The attractive force of gravity and electric forces decreases at the square of the distance. Gravitic and electric forces will thus be much more effective at holding your planet together. If you filled water with positive and negative much-more-powerful electric charges, called ions, they would hold your water together better than magnets to reduce evaporation. This way you could have a smaller planet with lower gravity yet the same evaporation rate.
Positive and negative ions dissolved in water are called salt. When you dissolve salt in water, the positive and negative ions separate and stick to positive and negative ends of the water molecules. This holds the water together much more strongly than magnets could.
For the sake of completeness, there's one case where magnetism makes sense to protect a water planet. A planet with a north and south magnetic pole gains some protection from the solar wind, a blast of positive and negative particles emitted from the sun which can knock air molecules away from a planet. However, gravity is a far more important factor in this sort of thing.
A few things to note
- The water in the middle of a big enough ball will freeze due to pressure.
- A planet-sized ball of water will heat up during assembly for the same reason meteors heat up when they hit the Earth. (Release of gravitational potential energy.) It'll take some time to cool off.
- Electromagnets work by reducing the effect of one half of a positive-negative electrostatic pair. In this sense, the most powerful magnets are just a weak, inefficient, roundabout way of producing electrostatic forces. You'll get better results by using electric charges directly.

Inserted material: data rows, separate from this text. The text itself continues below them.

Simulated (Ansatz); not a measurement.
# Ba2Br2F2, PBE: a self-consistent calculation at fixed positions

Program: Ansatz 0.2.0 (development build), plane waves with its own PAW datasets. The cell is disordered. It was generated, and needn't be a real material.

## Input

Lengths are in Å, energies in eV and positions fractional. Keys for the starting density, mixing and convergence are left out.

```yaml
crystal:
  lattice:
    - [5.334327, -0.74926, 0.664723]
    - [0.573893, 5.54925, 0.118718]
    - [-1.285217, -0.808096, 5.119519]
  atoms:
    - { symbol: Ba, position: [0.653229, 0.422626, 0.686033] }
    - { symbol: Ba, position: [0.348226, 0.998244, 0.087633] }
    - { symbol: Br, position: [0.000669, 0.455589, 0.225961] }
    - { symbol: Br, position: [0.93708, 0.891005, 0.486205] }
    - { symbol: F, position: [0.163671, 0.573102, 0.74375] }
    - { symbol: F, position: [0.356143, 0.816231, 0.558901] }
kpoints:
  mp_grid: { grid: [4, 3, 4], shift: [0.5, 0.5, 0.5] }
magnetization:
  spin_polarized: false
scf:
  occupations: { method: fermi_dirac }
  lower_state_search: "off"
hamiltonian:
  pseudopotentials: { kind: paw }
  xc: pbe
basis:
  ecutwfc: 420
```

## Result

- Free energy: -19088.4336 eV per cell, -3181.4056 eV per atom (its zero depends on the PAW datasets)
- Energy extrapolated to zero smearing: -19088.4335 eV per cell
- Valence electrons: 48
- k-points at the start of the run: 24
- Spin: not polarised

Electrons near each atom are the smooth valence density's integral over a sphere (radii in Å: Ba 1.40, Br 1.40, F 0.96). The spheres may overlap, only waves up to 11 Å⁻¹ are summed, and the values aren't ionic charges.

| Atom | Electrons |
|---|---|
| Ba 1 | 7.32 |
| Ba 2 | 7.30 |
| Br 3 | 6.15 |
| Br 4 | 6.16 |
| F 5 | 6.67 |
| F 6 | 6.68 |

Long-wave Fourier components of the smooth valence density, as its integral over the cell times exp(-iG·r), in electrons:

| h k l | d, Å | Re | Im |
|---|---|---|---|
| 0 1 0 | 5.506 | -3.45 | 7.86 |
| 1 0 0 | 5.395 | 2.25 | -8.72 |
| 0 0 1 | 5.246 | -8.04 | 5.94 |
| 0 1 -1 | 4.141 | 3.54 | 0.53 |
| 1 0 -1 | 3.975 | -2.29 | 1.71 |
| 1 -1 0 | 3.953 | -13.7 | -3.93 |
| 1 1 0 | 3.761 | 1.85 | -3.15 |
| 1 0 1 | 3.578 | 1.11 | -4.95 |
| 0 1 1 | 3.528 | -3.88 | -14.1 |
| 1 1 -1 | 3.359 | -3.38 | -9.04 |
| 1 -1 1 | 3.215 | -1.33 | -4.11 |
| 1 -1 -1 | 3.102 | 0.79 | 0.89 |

- Water remains at a liquid state when it's at an appropriate pressure and temperature. If you want to preserve Earth-like temperatures then you also have to preserve Earth-like pressures. Pressure is the weight of all the air above you. Decreasing the gravity of a planet reduces the weight of the air, so you'll have to add air to compensate. Thus, a low-gravity water planet will require a thicker atmosphere than Earth's. (Though much of this atmosphere may consist of water vapor, depending on the temperature, pressure and gravity, as well as what other elements are present in the atmosphere.)